In this world, nothing is a certainty but death and taxes. So how does a co-op or condo owner prepare for the certainty of death, as it relates to ownership interest and protect the asset for inheritance and possession purposes? Likewise, how does a board of directors exert control over who ultimately owns—as well as resides in—the apartment when a shareholder or deeded owner dies? One might think that it’s simply a matter of looking at a will to determine both ownership and possessory interests, but nothing in the world of New York real estate is ever simple. The type of ownership interest and, in the case of a co-op, the terms of the proprietary lease are crucial pieces that must be unraveled in the inheritance and occupancy puzzle that follows the death of a shareholder.
New York permits different types of ownership interests: tenancy by the entirety (for a legally married couple), joint tenants with right of survivorship, and tenants in common. In the cases of tenancy by the entirety and joint tenancy ownership, the other shareholder or owner automatically inherit the interest of the deceased owner. In the case of a tenant in common ownership, the decedent’s interest passes to his or her estate, and the terms of the will control the disposition of the property. If the surviving owner is already an occupant of the apartment or is a member of the immediate family or the spouse of the decedent, then possession should not be an issue of concern.

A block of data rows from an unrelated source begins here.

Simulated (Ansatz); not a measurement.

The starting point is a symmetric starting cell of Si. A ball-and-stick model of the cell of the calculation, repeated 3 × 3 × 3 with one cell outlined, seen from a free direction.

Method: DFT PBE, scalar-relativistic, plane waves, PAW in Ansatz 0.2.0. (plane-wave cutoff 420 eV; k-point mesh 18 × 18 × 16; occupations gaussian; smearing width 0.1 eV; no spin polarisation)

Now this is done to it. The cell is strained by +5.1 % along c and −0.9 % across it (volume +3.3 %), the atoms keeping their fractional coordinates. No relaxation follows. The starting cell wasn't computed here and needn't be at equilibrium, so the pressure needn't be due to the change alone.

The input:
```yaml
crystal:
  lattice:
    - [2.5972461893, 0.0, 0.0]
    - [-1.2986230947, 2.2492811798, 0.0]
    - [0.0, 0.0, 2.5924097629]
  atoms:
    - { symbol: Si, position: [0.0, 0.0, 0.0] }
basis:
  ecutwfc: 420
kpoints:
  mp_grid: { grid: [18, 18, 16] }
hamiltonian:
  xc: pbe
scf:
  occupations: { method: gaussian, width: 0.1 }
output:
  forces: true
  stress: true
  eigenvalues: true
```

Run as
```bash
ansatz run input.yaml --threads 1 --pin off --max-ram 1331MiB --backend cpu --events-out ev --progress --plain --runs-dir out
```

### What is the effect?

Complications often arise when the owner dies intestate or when a family member moves in after the death of the shareholder. A board should have rules and regulations in place to deal with these circumstances in order to prevent problems, complications and unnecessary litigation. There should be a fixed policy within the building that is adhered to when a shareholder or unit owner dies. The policy should be provided by the management company to the decedent’s representative within a reasonable period after the death of the owner. The policy should specify the estate’s obligations regarding maintenance payments, occupancy and, in the case of a co-op, how shares are transferred to the surviving spouse or heirs. If there is no movement on the part of the estate, either to resolve occupancy issues or to pay the accruing maintenance or common charges, within three months after the death of the unit owner, the board of directors should seek counsel to determine what legal steps, if any, must be taken.
A last will and testament may control the transfer of ownership, but it does not give an automatic right to occupancy of the apartment. If a shareholder or unit owner lived alone, then, under most circumstances, the heir cannot just move into the apartment after the death of the shareholder or owner. Typically, in the course of assignment of shares, the board has the right to approve the occupancy prior to the transfer. Yet, when it comes to an inheritance, the terms of the occupancy agreement will determine how much control the board has to approve the heir or whether or not the family member will have the right not only to own, but ultimately to occupy, the apartment.
Whether or not there is a will, a proprietary lease in a co-op will not terminate upon the death of an owner. Most cooperative boards permit family members to continue to occupy an apartment after the death of a shareholder, provided that they resided with the deceased shareholder prior to his or her death. But if the shareholder lived alone, no one can move into the apartment without permission of the board of directors. This includes the heirs, as well as the executor of the estate, whose sole purpose is to wind up the affairs of the estate, including removal of personal effects and sale of the unit. Maintenance payments continue to accrue, and the estate is liable for those payments. If someone occupies the apartment without the permission of the cooperative, the corporation may commence an action against the estate for a breach of the proprietary lease. Further, the cooperative cannot accept payment of the maintenance from anyone other than the estate of the shareholder, without risking an assertion of waiver, even if the proprietary lease states otherwise.